The Manila Hilton was the sign that Manila and the Philippines had arrived and plugged into the "space-age." The hotel was the most modern in Asia when it was built, lording it over Manila as the city’s tallest building for over a decade. At that time, it became the nexus to the city’s social life, eclipsing even the Manila Hotel.

The owners, the Delgado family, chose the most celebrated operator at the time, the Hilton chain. Conrad Hilton was the famous hotelier who started out with a rundown inn in Cisco, Texas in 1919. He slowly built the first coast-to-coast chain in the 40’s that spread from the Beverly Hills Hilton in LA to the Waldorf Astoria in New York. Hilton went international in the 1950’s onwards with hotels in Puerto Rico, Havana, Rome, Athens, Paris, and Cairo. The Far East beckoned in the 1960’s and the first stop was Manila.

The Delgado’s property was a site on Isaac Peral (now United Nations Avenue). It was formerly the location of the massive Episcopalian Cathedral and it overlooked the spacious Luneta. More importantly, it had (and still has) a fantastic view of Manila’s famous sunset. This was one asset that the owners and designers wanted to exploit along with the rest of the brief that stated that the new hotel was to be "…sophisticated, complete and indigenous."

The hotel’s construction was to use, as much as possible, local contractors, materials, labor and suppliers. Its design was to be a blend of the best western practices providing "every modern convenience world travellers have come to expect" while exuding an indigenous feel that would connect the guests to the location and the resident culture.

Fusion Architecture

The architects chosen for the job had to also keep the image of the Hilton chain clear while adapting local flair. Two architects were involved in this project, Carlos Arguelles and Welton Becket. Arguelles was by then the busiest architect in Manila having just completed the Philamlife building (also on Isaac Peral). Welton Becket was Conrad Hilton’s architect of choice, having just completed the famous Havana Hilton (Fidel Castro’s favorite) and the Cairo Hilton. (Yes, he was also the designer of the now demolished Jai Alai).
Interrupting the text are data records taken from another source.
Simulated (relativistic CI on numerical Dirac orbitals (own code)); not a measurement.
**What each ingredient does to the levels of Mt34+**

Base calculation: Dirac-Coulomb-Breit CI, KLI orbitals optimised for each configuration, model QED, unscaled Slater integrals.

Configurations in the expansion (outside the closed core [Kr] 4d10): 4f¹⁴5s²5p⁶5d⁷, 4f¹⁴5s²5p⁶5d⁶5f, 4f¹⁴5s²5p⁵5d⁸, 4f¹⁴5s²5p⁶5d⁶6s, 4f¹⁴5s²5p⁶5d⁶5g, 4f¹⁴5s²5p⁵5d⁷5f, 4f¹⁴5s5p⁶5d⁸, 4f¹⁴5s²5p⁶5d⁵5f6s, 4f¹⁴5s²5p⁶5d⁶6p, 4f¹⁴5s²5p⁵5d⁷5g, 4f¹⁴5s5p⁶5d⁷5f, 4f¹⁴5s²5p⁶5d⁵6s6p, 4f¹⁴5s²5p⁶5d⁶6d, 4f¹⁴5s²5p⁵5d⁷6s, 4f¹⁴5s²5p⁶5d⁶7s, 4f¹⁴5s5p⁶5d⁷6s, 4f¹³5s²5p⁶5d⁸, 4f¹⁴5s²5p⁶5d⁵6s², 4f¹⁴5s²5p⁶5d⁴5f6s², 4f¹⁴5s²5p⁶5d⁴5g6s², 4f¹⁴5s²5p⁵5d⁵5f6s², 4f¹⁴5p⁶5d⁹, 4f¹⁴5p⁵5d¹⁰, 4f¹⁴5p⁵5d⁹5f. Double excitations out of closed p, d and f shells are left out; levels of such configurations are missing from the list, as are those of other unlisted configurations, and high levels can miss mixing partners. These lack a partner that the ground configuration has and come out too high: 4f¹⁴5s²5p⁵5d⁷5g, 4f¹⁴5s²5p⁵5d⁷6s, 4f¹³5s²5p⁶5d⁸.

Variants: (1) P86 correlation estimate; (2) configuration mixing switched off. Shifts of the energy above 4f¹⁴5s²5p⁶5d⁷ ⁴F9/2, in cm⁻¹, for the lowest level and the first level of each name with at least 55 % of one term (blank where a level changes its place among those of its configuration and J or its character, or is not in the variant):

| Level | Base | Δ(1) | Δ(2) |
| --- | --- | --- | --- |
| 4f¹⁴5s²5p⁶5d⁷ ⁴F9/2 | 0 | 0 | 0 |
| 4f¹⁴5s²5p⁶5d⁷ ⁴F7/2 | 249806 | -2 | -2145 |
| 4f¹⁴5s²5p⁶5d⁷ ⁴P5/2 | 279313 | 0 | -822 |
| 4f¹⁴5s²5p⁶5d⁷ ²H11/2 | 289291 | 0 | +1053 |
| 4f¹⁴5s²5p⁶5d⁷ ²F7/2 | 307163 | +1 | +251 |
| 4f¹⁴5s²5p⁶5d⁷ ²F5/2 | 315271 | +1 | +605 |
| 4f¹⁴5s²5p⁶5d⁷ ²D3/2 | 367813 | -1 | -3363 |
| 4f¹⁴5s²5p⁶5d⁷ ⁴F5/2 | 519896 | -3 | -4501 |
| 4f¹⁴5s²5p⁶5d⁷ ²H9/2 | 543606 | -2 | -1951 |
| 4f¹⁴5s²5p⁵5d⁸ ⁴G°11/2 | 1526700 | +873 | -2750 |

The designs were prepared both in New York and in Manila with Becket himself and Arguelles intimately involved. Arguelles had worked for Becket after the war and had come into his own in Manila. The Hilton formula was a signature rectangular slab on a podium that contained the ballroom, restaurants and pool. Opportunities for architectural expression were to be found in the top of the tower, at the podium facades, the landscape and the interior design. It was the first project in Manila that incorporated all these scopes of design under a focused concept.

Becket assigned his best interior designer, Scollard Maas, to the job. Maas had just completed the Cairo Hilton and was astonished to find Manila designers, artisans, contractors and suppliers at par with the rest of the world. But his first impression of Manila was "the beauty of the (city) – the tropical atmosphere, the harbor. Most of all, the sunsets …(which were) indescribable."

Going Native

The Manila Hilton project was such an important one for Becket that his architectural biography includes a whole chapter on it. Noted in this book was the Manila Hilton’s influence on the design industry in Manila. Maas tells of their discovery of Spanish colonial antique furniture, indigenous Filipino furniture, seashells for lamps, mirrors, and finally beautiful linen and native fabrics. Maas was dismayed that " (though) the people liked good things …at that time, if it was local, it just couldn’t be good or exciting."

The book claims that the hotel project and its use of these materials and furniture changed the local outlook. It stated, "The result (being) a hotel, sophisticated, modern in every way, luxurious to a degree, in which almost every item of furniture or furnishings was made of beautiful native materials by Filipino workmen in designs done specifically for the hotel."

These claims may be true but also at about this time there was a brewing nationalism expressed in growing interest in heritage, architectural conservation and indigenous design. The first conservation efforts were made on Intramuros and a number of old churches like Morong. Maranaw design was also being appropriated for building embellishment. The Philippine pavilion at the New York World’s Fair of ’64 used a Filipino silhouette and indigenous materials.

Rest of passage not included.